Systems That Learn · Technical Deep Dive

The System That Watches Itself Fail

Inside a Python program that monitors its own mistakes, extracts what went wrong, and rewrites its own instruction manual—all without machine learning.

Keith Binkley · February 2026

There is a Python program running on my laptop that does something I find philosophically interesting. Every time it fails to do what I want, it writes down how it failed, figures out why it didn't understand me, and suggests changes to its own vocabulary so it won't make the same mistake twice.

It's not AGI. It's not even particularly complex. It's 348 lines of code, mostly keyword matching and frequency counting. But what it does—automatically closing the gap between what humans say and what software understands—feels like a small, real version of a very big idea.

This is the story of how that program works. We're going to look at the actual Python code, line by line in places, because the details are where the interesting decisions live. If you've never written Python before, that's fine—I'll translate as we go. If you have, I think you'll appreciate how much can be accomplished with Counter, a few regexes, and a well-chosen data structure.

• • •

The Problem: 36 Skills, Zero Mind-Reading

Let me set the scene. I work with an AI coding assistant called dbt-agent that has 36 specialized "skills"—bundles of instructions that tell the AI how to handle specific types of work. There's a skill for migrating legacy SQL to dbt. A skill for running QA validation. A skill for optimizing Redshift queries. Each one is like a different hat the assistant can put on.

Each skill has trigger phrases: keywords that, when detected in what the user types, cause that skill to activate. The migration skill listens for words like "migrate," "legacy," "pipeline migration." The QA skill listens for "validate," "variance," "test."

The problem is obvious if you think about it for more than five seconds: humans don't speak in keywords.
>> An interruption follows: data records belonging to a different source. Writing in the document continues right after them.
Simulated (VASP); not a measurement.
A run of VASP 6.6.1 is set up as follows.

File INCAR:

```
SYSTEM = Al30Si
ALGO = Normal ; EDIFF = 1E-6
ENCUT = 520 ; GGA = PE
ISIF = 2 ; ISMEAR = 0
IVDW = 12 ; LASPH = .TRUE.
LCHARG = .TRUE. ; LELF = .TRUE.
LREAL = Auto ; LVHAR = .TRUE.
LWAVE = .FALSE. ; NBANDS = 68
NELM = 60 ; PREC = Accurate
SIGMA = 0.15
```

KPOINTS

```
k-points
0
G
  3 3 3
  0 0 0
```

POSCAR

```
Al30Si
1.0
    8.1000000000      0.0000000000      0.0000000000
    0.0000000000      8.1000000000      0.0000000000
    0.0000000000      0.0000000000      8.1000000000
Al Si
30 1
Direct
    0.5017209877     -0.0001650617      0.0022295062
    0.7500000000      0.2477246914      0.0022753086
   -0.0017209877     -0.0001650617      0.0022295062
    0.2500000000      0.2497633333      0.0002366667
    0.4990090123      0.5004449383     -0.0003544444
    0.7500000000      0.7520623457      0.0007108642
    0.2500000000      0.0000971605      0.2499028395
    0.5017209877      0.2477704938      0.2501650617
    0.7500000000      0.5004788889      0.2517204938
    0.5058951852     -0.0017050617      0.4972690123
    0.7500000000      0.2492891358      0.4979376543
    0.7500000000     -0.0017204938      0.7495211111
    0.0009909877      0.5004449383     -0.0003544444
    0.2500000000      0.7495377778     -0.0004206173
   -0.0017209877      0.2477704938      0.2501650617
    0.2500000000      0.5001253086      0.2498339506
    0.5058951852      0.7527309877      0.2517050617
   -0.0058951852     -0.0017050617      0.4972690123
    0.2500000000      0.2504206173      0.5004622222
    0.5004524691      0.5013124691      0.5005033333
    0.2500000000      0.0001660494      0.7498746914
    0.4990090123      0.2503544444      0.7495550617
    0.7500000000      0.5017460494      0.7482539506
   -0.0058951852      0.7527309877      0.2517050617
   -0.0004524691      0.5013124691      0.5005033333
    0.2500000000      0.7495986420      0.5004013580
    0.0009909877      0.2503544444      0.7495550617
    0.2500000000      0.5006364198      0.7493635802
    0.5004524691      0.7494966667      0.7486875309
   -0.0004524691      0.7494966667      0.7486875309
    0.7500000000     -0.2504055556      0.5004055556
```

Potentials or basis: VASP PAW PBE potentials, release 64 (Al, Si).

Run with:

Someone types "Can you convert this old SQL into a dbt model?" They mean migration. But the migration skill is listening for "migrate" and "legacy script." The word "convert" isn't in the trigger list. The word "old" isn't either. The skill doesn't fire. The user gets a generic response instead of the specialized one.

The system was failing not because it was broken, but because it was listening for the wrong words.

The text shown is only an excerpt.